Table of Contents
Git Goods is an online shopping platform that focuses on selling a variety of games and products. To cater to its large customer base of avid gamers, the application has been designed to manage surges in traffic and minimise outages. Read more
SOA Layered Architecture and Technical Overview Diagram
Solution Architecture
Run docker compose up
to start all services
$ docker build -f order.Dockerfile -t docker_id/order:1.0 ./
$ docker run —-env-file ./.env -p 5002:5002 docker_id/order:1.0
$ docker run -d --name some-rabbit -p 5672:5672 -p 15672:15672 rabbitmq:3-management
Use Case Diagram
- Our site availability is set at 99.9% which corresponds to 8 hours 45 minutes and 36 seconds of downtime per year. Recovery time objective (RTO) set at 45 minutes and recovery point objective set at 12 hours. For incident response, the mean time to detect (MTTD) will be 10 minutes.
Reliability | Performance Efficiency | Operability |
---|---|---|
System must be able to recover from failure with data loss within SLAs. | Site should be displayed to at least 1,000 concurrent users in < 500ms | Monitoring tools in-place to ensure our system’s operations always meet our SLAs. |
Persistent and durable data storage to prevent data loss. | Validation of order placed should take < 500ms | Messaging integrations to immediately alert any consistent spike in monitoring metrics or failures within 20mins. |
Automated backups every 12 hours. Warm Standby disaster recovery strategy to meet RTO. |
Security | Maintainability |
---|---|
Firewall in front of application and DDoS protection to stop attack on network while ensuring secure data flow and storage. | Microservices architecture to ensure individual services are independent of one another, and changes to one would have minimal impact on the rest. |
Personally identifiable information will be changed from plaintext to ciphertext through field-level encryption in order to protect sensitive data fields individually while retaining the structure of the application payload. It should be encrypted or masked both in transit and at rest. | Automated CI/CD pipeline should finish in under 30 mins. |
We use Athena’s Federated Query feature to query DynamoDB, which stores sellers’ sale data, to build analytics reports and gain quick insights on our customers.
Quicksight Visualisations
To monitor required CI/CD metrics like throughput, productivity and deployment failures, we re-used Athena and QuickSight to build custom visualisations. When a developer pushes a code change, it goes through several phases in CodePipeline. For each action in the CodePipeline, the following series of actions would occur:
- An Amazon CloudWatch rule creates a CloudWatch event containing the action’s metadata.
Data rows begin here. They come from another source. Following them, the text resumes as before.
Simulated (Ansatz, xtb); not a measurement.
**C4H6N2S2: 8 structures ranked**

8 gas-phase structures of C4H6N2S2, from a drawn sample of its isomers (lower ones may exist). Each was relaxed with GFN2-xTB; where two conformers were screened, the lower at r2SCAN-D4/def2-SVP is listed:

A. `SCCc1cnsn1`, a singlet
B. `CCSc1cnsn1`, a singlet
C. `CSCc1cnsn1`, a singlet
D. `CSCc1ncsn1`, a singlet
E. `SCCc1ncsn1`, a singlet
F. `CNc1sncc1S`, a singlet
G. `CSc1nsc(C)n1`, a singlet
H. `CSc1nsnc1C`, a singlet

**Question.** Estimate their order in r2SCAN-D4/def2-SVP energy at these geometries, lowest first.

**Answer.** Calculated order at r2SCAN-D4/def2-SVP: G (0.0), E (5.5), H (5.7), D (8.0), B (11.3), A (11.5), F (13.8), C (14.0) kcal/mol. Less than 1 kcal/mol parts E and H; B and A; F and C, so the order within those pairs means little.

- The CloudWatch event triggers an AWS Lambda function.
- The Lambda function extracts relevant reporting data and writes it to a CSV file in an Amazon S3 bucket.
- Amazon Athena queries the Amazon S3 bucket and loads the query results into SPICE (an in-memory engine for Amazon QuickSight).
- Amazon QuickSight obtains data from SPICE to build dashboard displays for the management team.
Our development team can then utilise this data to improve their processes and optimise future releases.
Our entire Fargate environment containing our running services would be replicated across multiple availability zones. When an incident occurs on one of these availability zones affecting its availability, we are able to automatically failover to our other availability zones to minimise any disruption and downtime experienced by customers.
-
DAX High Availability: While DynamoDB itself has high availability, AWS DAX is also used to serve as the in-memory cache layer to retrieve frequently accessed information to improve performance, while also handling and performing its own automatic failover in the event a primary node in a DAX cluster fails. This can help to supplement cases where DynamoDB is unable to serve read traffic due to I/O suspensions for backups or scheduled maintenance, and read traffic can be resolved at DAX, thereby increasing the availability of our database as well.
-
DAX Cluster Horizontal Scaling: DAX helps with our scalability as well because of the use of nodes. We create a DAX cluster, which consists of different nodes, each with their own instance of the DAX caching software. One of the nodes is the primary node while the rest are read replicas. In the event of high traffic, we can create more nodes. We chose to use horizontal scaling, which increases the number of read replica nodes.
-
Target Tracking Scaling Policies: used to help define how ECS can respond in events of low or high traffic, where CPU utilisation falls below or goes above a certain threshold. This minimises cost by scaling down infrastructure (launching more tasks) when the application load does not fully utilise the instances they are running on, or scaling up infrastructure to prevent it from bursting when more traffic is received.
-
Step Scaling Policies: In anticipation of disproportionately high traffic such as during the Sales period, target tracking scaling policies may not respond quickly enough as it assumes that the resource utilisation metric would scale proportionally when more tasks are added. For such scenarios, we would define Step Scaling Policies instead as it gives us more control over our resources by being able to define custom bounds and how many tasks to add or remove at different boundaries.
- Using AWS CodePipeline, we automated the build, tag, push and deploy steps for faster and more consistent deployments when code is updated. We used AWS CodeCommit to host our private Git repository, providing version control and a tool for source code management. This also helps to minimise any unnecessary network calls through the internet.
- Our ECS containers are set up with blue/green deployment, where blue is the current task running, and green is the new task with the latest image pulled from ECR. Once ECS determines that the new task is running fine and healthy, it will route all traffic to the new task, before draining the old task and retiring it.
- WAF helps to prevent threats such as DDos or injection attacks.
- With AWS Cloudfront and WAF integration, we are able to block any malicious requests made to the Cloudfront CDN based on the criteria defined in the WAF Access Control List (ACL) associated with the CDN distribution.
Cognito provides a convenient way to add user sign-up and sign-in features, as well as to control access to web applications.
- With Cognito User Pools, aws helps to handle the resources which users will use to authenticate with.
- Using Cognito Identity Pools, we are able to authorise certain uses and grant them temporary access to other services. In this case, we are able to provide temporary AWS credentials to the Git Goods business team when they need to access certain AWS resources.